When my three children were tiny, eating together was excruciating – first because they would eat dinner at 5pm and that made me feel like an old age pensioner – but also because nobody had developed the social skills to make dinner interesting, or even tolerable. Food and tantrums were thrown, voices were raised, and every evening was tense.

Now, my kids finally have the skills to sit at the table and hold a conversation. But when I’d ask them about their days, all I got were grunts, eye rolls, and a request to pass the tomato sauce (MUST it go on absolutely everything?).

No I don’t serve my kids every night haha

That was until I came up with a conversation starter that gets everyone thinking, and talking. I started asking my kids, “What was your play of the day?”

In other words, what is the best thing that happened to you today? But we call it “play of the day” because rhyming makes everything fun.

Then the person who has answered the question gets to ask someone else, and so it goes around the table until everyone has shared something about their day that made them happy.

It’s always a race to see who will ask the question first, when we sit down.

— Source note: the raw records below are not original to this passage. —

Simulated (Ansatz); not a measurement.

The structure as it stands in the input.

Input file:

Often there are stories attached to the play of the day, but sometimes it’s just a short answer. Either way is fine. But before we know it we’re halfway through dinner and we’ve spent all that time focusing on wonderful things that have happened – all the while practising our story-telling and listening skills.

It has transformed our dinner time into a positive, feel-good event that everyone leaves feeling cheerful. I plan to keep asking my children for their play of the day at every dinner we share – and hopefully, one day, my children’s children too.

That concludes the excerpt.